A slimy trail of troll-filth remains hanging from the door of my office. I work myself a few feet into my office, but the place already reeks of a corrupted odor. I feel the blood draining from my face, and my stomach begins to clench. I splash the hot coffee in my face to try to settle myself.

TGIF. In God's name we pray.

Wednesday, July 23, 2008

Wednesday is here to stay.

Petronox crashes into my office, breathless and agitated. One hand rests against the frame around my office door, the other points down the hallway toward the front of the building. He is trying to tell me something, but all I catch is:

"Look...(pant)...dark...(gasp)...quick...(huff)...now...(rasp)!"

"Is it a monster?" I ask him, reaching across my desk for the small box of raisins I had placed there this morning. One by one I separate a raisin from it's smooshed brethren, waiting for Petro to regain his composure. One by one I place a wrinkled bit on my tongue, and then mash it between my teeth, while Petro doubles over coughing and gagging. I use a #2 pencil to pry some raisin from between my molars as Petro spits foamy saliva onto my office carpet.

There is no way I am going to clean that shit up.

Sunday, July 13, 2008

Precise Instructions for Murf's Summer Stew

This recipe entry is dedicated to a special chef out there who, through some delicious creations of her own, has inspired me to improve my culinary techniques and methods.

Now, on with the show: MURF’S SUMMER STEW (recipe based off a recipe from Murf’s mom, who is an artisan stewstress.)




Why is it called ‘Summer Stew’ you ask? Well, because I made it in the summer. BAM! That’s why. Now here is the ingredient list. If you want to recreate this stew for yourself, then you must follow these instructions with the utmost precision. Luckily for you, I wrote them all down. And by ‘wrote them all down’, I mean I will vaguely recall what I think I threw into the crock pot this morning.

1 cup of Stew-beef-meat. Maybe it was half a pound? It was one good-sized handful of those chunks of beef that are already cut into big pieces. It was two small-sized handfuls of those chunks of beef that are already cut unto big pieces. If you have medium-sized hands, then I will trust in your own interpolation methods to figure out the correct amount of beef.
14-17 baby carrots from one of those bags of baby carrots.
2 red potatoes chopped into potato chunks.
1 can of diced tomatoes with the basil on the label.
1/3 of a softball-sized white onion, chopped into onion chunks.
1 and a half cups of SANGRIA BOXED WINE (angelic humming queue here) Maybe 2 cups. Heck, just use as much as would fit in a small crock pot to fill it up to an inch short of the top of the vegetables.

Directions: dump all of the above into a crock pot. Make sure you dump all the juice from the can of diced tomatoes in there as well, as it, combined with the boxed wine, makes the perfect sauce. Cook on High for 8-10 hours.

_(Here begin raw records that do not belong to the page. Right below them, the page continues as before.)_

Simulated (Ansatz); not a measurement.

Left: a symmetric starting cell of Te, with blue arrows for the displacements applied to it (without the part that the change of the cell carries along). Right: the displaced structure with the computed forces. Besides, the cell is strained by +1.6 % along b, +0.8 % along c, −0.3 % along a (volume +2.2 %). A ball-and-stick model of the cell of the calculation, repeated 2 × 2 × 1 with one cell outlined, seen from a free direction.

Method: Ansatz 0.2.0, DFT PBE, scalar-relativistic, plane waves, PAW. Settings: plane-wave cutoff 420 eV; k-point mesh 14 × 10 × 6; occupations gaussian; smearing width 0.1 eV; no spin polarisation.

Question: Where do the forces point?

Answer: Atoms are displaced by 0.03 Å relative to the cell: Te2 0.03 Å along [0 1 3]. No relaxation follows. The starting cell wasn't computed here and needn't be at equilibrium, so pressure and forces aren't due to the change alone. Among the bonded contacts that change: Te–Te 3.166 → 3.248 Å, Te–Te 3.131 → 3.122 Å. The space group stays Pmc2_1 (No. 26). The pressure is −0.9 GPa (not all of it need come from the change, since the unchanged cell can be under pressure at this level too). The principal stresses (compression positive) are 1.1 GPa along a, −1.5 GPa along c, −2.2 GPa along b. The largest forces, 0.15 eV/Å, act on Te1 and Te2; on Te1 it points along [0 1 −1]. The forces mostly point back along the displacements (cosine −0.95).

How it tastes: Friggin amazing. It’s as good as a backrub from the Queen of England.

Wednesday, July 02, 2008

Office Dream

You know that dream where all of the sudden you are naked at work, and everyone is staring at you? That dream where, one moment you are in your pressed khakis and your sunset-pink button down, standing in front of the big dry-erase board trying to explain to your colleagues some pulse-width correction scheme, and then the next moment you are completely unclothed, chest hair undulating with the breeze from the ceiling fan, naughty bits hung akimbo, your heart's quickening beats visible for all in the conference room to see. That dream where you slowly turn back to your presentation, intensely aware that your pale buttocks are surveying the room, and that every freckle, every hair, every imperfect inch of your skin is screaming out to your audience for attention. That dream where you can feel the heat of those dozens of eyeballs burning through your body, hungrily devouring your every movement, lapping at the lines and angles of your exposed flesh as you shift positions and try to concentrate on explaining your thoughts on time-gain control and multi-trigger levels.

Do you know this dream that I speak of? Well, today I plan to live the dream.

Tuesday, July 01, 2008

Post Coffee, Pre Demerol

Dillian walks into my office this morning and comments on my work attire.

"Are those grenades on your shorts?" he inquires. His eyes protrude from their sockets. They pulse with greedy desire. "Are those actually orange grenades all over your shorts?"

"No Dillian, those are pineapples." I correct him with all the patience of atomic fusion. "And these aren't shorts, they are jams."

Dillian stutters and convulses in my doorway. He shapes his mouth into a grimace of mental anguish. "Would HR approve of this?" he guffaws at me, his teeth vibrating in his skull. My hand moves slowly toward my bottom desk drawer, where a real grenade sleeps, but then Dillian turns to leave. I can hear him bouncing and sliding down the hallway.

Highway to the danger zone, Dillian old buddy old pal.